And why should you care about Thomas Reid’s philosophy? Because it’s the best way to explain the foundations of science; not that there aren’t valuable contributions to that area of study from my other philosophy homeboys David Hume, Immanuel Kant, and Alvin Plantinga. (William James, too.)
And one other reason–Kierkegaard may be the captain of the philosophers, and Jean-Luc Marion may be the captain of the next generation of philosophers, but Thomas Reid is the king of Scottish common-sense philosophy.

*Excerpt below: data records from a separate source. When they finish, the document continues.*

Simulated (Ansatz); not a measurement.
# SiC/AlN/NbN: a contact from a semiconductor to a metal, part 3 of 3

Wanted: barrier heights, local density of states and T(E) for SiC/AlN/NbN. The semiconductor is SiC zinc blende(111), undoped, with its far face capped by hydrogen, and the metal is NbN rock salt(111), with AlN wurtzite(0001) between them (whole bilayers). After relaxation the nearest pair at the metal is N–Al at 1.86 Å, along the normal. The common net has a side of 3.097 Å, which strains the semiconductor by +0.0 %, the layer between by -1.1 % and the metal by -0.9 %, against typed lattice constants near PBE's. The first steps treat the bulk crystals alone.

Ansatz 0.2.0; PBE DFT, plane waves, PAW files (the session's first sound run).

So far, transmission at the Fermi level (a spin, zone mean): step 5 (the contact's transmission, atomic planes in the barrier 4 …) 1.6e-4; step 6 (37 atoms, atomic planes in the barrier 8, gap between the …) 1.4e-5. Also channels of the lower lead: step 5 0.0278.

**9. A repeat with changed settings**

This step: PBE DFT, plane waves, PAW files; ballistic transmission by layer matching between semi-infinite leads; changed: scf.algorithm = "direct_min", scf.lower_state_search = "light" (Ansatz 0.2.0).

That stuff is mostly ignored or forgotten now, but it had a big influence in earlier days of US history. Expect a new video introducing Reid’s presentation of common-sense philosophy each Monday until the series is complete.
Published in Religion & Philosophy
Thomas Reid is the greatest of the common-sense philosophers.
Thanks for your pointing out where your new videos will be.
I very much enjoy the ones I have watched in the past. You have such a nice blend of exuberance and intelligence. Hope others find your vids and like the experience as well.
The hat looks like it’s part of this family:
Makes sense. Scotland can be cold.
Thank you!
(I have a new one for the YouTube channel scheduled for each Monday for more than a year from now. Trying to make Thursday airings a regular or semi-regular thing. Nudging Rumble towards regular Monday videos for a good long while, and hoping to expand with some real Augustine theology of desire stuff on Thursdays.)
Stole one of Ben’s.
I watch that channel a lot.
The hat looks like a Liberty Cap, popular as a symbol of liberty in the 1780s and 1790s.
It was the fashion of the day:
I’m sure you could rock it and bring it back.
That might have occurred to me if I were smarter, given the Hume picture.
Not likely.
Try it. I think you can do it.
You can’t make me!
Did I say that? Yeah, that’s the sorta thing I mighta said. Yeah, I can’t make you.
That’s what happens when you’ve just gotten out of the shower and the portrait guy shows up. You just have to go with it. Those portrait guys don’t wait around.
We almost got to all kinds of interesting epistemological and metaphysical questions inherent in the topic but Ricochetti are off a funny hat binge by the third comment… Like trying to continue a fifth-grade math class after some kid farts loudly…
There is something refreshing about Reid’s approach: Let’s not screw around pretending that there is no external real world or that we can’t know it or that we don’t experience and know it in the same way or that we can’t talk about it meaningfully. Let’s not pretend that we don’t have a pretty good shared sense of right and wrong. Don’t get esoteric about memory, personal identity, or mental acts–the same guy does, remembers, acts, thinks over time. Those acts and events are not separate instances of human beings. If your method puts you at odds with common sense, then your method sucks. Stop it.
Amen.
If you bring it back, be sure to drop it once all of the hip posers catch on. Cause once it’s, like, a thing it’ll go from kinda cool to especially uncool especially fast.
For the record, I don’t think I could rock it. To Ricochet’s trendsetters: you won’t have to worry about any toe-stepping from me.
Update:
10 videos aired so far.
22 videos total.
The last one will air on August 9.
My article explaining how Alvin Plantinga develops Reid’s epistemology was just published in Criswell Theological Review.